There are no prawn cocktail flavour crisps in Portugal, though, so I only eat them when I am in England, go to Sainsbury’s with my mother, and sneak a bag or two into the shopping trolley when she’s not looking. I am aware that this is ridiculous for a 54 year old, but I’m still 12 on the inside, and sneaking crisps into the shopping just adds to the flavour of the prawn cocktail flavouring chemicals.
When you have grown up with a dizzying array of flavours of crisps and corn snacks to choose from, moving to a country that doesn’t value flavoured powders dusted onto snacks can be quite the shock. It’s not that I was expecting there to be all the flavours of crisps. I just hadn’t thought about it, because having many flavours of crisps and monster munch, to me, was like having oxygen. You don’t move to Portugal wondering if the oxygen is going to be the same, do you? When I discovered that crisp flavours didn’t even exist here, I had to take a moment to recalibrate.
At first I believed that the Portuguese were crazy. Why wouldn’t you want even a crisp basic such as the cheese and onion or the salt and vinegar? That’s madness. Back then, there were three kinds of potato crisps in Portugal: salted, ridged salted, “handmade” salted (there were also salted straw potatoes but they’re only really used for cooking so they don’t count). Over the years, some flavours and types have been added, including the invasion of the Cheeto and the occasional appearance of Salt and Vinegar which, for a while, were inexplicably called “Alpine” flavour, but it’s still mostly salted, and there will never be THE CRISP AISLE1 like you get in Sainsbury’s/Tesco/Morrisons etc. The Portuguese even EAT the things differently, too.2
I now realise that it’s the British who are crazy, nobody needs that many crisps, but I do still craved a prawn cocktail crisp now and then, just as I craved other things I like that aren’t a thing in Portugal and it wasn’t just crisps. There are even SOME (non potato) VEGETABLES.
Despite my recalibrations, I still felt like I needed access to things that just aren’t a thing in Portugal, but that are a thing for me, like a kind of refuge, so I had a place in my cupboard and my fridge that were mine, for my things, for moments when I needed comfort. I lived in a village, with Portuguese minimercados, one supermarket 15km away which sold only Portuguese food, had a Portuguese husband and a Portuguese mother-in-law who were quite averse to change. There were so many struggles and battles about food, that surrender was the only option. I’ll write about those struggles and battles another day, but for now, suffice to say it was just easier to go with the Portuguese way. I already liked Portuguese food in general, but I came to love it, so much I eventually wrote books about it, but I still had a shelf of MY things.
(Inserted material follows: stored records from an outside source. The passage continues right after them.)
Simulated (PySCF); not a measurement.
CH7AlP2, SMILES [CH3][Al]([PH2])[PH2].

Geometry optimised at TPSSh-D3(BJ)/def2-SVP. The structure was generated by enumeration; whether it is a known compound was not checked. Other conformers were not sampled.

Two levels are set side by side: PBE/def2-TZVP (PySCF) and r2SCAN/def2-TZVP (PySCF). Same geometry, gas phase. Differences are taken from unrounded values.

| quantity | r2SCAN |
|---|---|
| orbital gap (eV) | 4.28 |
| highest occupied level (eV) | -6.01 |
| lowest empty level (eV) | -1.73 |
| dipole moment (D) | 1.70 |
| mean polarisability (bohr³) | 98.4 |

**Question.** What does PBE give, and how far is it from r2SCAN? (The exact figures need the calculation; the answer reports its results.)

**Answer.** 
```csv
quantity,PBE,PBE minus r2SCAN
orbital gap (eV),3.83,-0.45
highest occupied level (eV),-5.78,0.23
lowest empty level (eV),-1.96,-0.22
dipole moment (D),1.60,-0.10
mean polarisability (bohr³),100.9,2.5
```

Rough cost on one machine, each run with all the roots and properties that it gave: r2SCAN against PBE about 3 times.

I would bring back jars of things in my suitcase from England, and pray that they wouldn’t shatter. If we went to the Algarve, I would jump at the chance to go to the big supermarket that caters for the British crowd down there and stock up. There’s a shop that imports foods from UK and US mostly, that supplies quite an odd selection of stuff at high prices. When Lidl first arrived, it would have those English weeks occasionally, and I’d keep my eye on the weird stuff that was supposedly English, in case something I actually wanted appeared. Then, I would ration those things for myself, and worry about them running out.
But that was tiring, and after a couple of years of hoarding jars and tins of British things, I became more proactive, i.e. incredibly irritating to people who don’t like the smell of vinegar permeating the house.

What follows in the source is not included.